Hi ! Thanks for helping out. I thought about kernel bug at first but my tests so far have proven that it is latest u-boot that breaks emmc on bpi-r64. I successfully tested emmc with kernel 5.4 but old u-boot (see bootlog with few mount commands) boot_5.4.log (41,3 Ko) Looks like old uboot has external mediatek mmc drivers for emmc and sd. In new uboot, sd is taken care by mtk-sd.c as you pointed but emmc is handled by legacy mmc. So I’ll dig into that.
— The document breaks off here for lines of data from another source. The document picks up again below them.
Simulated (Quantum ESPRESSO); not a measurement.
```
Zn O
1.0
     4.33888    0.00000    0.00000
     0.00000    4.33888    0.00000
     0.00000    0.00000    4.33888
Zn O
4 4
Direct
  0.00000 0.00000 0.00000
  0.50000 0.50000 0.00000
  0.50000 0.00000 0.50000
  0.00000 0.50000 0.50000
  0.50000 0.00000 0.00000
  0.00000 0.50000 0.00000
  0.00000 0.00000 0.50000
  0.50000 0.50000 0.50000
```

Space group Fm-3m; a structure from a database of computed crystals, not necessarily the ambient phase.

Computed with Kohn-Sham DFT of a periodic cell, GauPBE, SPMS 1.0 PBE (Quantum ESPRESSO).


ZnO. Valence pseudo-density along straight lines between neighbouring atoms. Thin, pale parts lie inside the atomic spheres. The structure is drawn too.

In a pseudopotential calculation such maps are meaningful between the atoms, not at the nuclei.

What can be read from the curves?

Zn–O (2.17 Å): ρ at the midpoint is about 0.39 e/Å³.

Hi. I have beginner level question. I have successfully built openwrt from scratch and ended up with the following files: bin/targets/mediatek/mt7622/openwrt-mediatek-mt7622-bpi_bananapi-r64-initramfs-kernel.bin bin/targets/mediatek/mt7622/openwrt-mediatek-mt7622-bpi_bananapi-r64-squashfs-sysupgrade.bin
I flashed the initramfs-kernel.bin to eMMC via TFTP.
How do I flash the sysupgrade.bin? Should I use the sysupgrade command after booting the kernel?
I will do some tests too,if i find some time…currently extremely limited because of corona (2 kids at home).
As far as i read
- not kernel-related (makes it strange because uboot and linux using separate drivers that should work without the other and made a own initialization) => i guess problem is another subsysten (e.g. missing clock in linux,which is initialized by old uboot but not in new/linux)…but also here it’s strange that emmc in uboot works (loading kernel)
- old uboot not affected
at least i get same errors with new uboot (2020-04-rc2, linux kernel 5.4.30-bpi-r64-main)
root@bpi-r64:~# mount /dev/mmcblk0p1 /mnt/emmc1
[ 48.558600] mtk-msdc 11230000.mmc: phase: [map:7ffffff] [maxlen:27] [final:9]
[ 48.573418] mtk-msdc 11230000.mmc: phase: [map:7ffffff] [maxlen:27] [final:9]
[ 48.655068] mtk-msdc 11230000.mmc: phase: [map:7ffffff] [maxlen:27] [final:9]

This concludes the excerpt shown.